We think too much and feel too little; Charlie Chaplin’s Famous Speech on Human Rights in ‘The Dictator’
The Immortally Famous Silent Movie Comedian, Charlie Chaplin, was known for his political views, and, after the end of the silent movie era, often used his films as a platform to express them. He was a vocal advocate for human rights and social justice. One of his most famous quotes on the subject is “We think too much and feel too little.” from his 1940 film “The Great Dictator”. In this film, Chaplin satirized dictator Adolf Hitler and the rise of fascism in Europe. Through the character of a Jewish Barber, who is mistaken for a dictator, he delivers a powerful speech where he calls for peace and human rights. In this speech he talks about the importance of understanding and empathy towards others, the need to respect individual freedoms and the right to live in peace.
As a Human Rights Advocate and Activist myself, I have always been deeply moved by the powerful speeches and messages conveyed in Charlie Chaplin’s films. One speech in particular that resonates with me is the one delivered by the Jewish Barber in “The Great Dictator.” In this speech, Chaplin calls for unity among all people, regardless of their background, and for the rejection of hatred and intolerance. He promotes the idea that the power of the people can create a better world, and the need to fight for democracy, freedom, and equality. As I reflect on the current state of humanity, I am struck by how relevant Chaplin’s words still are today. In a world where division, hate, and inequality seem to be on the rise, his message of unity and empathy is more important than ever.
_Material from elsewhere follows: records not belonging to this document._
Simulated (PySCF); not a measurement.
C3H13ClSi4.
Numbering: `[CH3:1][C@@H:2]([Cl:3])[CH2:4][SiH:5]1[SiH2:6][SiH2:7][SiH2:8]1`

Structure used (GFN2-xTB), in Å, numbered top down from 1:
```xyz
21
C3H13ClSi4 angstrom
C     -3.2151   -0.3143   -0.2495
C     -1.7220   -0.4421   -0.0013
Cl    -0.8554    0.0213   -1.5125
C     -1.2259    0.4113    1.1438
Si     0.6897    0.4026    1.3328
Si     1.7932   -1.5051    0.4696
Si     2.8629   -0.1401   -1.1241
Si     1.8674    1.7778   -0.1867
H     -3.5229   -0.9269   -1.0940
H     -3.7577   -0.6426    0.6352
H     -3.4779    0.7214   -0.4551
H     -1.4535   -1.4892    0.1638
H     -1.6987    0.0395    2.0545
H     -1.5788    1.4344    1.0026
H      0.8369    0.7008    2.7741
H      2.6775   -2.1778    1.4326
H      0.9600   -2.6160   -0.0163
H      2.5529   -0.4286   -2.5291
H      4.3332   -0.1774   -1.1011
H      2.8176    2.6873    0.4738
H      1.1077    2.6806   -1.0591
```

Jiddu Krishnamurti, an Indian philosopher and spiritual teacher, spoke of a “crisis in consciousness” that he believed humanity was suffering from. He believed that this crisis was a result of our inability to see beyond our own narrow self-interests and to understand the interconnectedness of all things.
I believe that Chaplin’s speech in “The Great Dictator” is a powerful call to address this crisis in consciousness. It reminds us that our actions and attitudes have a direct impact on the lives of others, and that true progress can only be achieved when we come together as one humanity. As a Staunch Believer in Universal Human Rights, I am honored to share this powerful and moving speech with others. It is my hope that by doing so, we can inspire more people to work towards creating a better world for all.
Chaplin’s great speech calling for peace and human rights in The Great Dictator
The full transcript of Charlie Chaplin’s speech in “The Great Dictator” is quite long. Here is a shortened version of the speech:
“I’m sorry, but I don’t want to be an emperor. That’s not my business. I don’t want to rule or conquer anyone. I should like to help everyone, if possible, Jew, Gentile, black man, white. We all want to help one another. Human beings are like that. We want to live by each other’s happiness, not by each other’s misery.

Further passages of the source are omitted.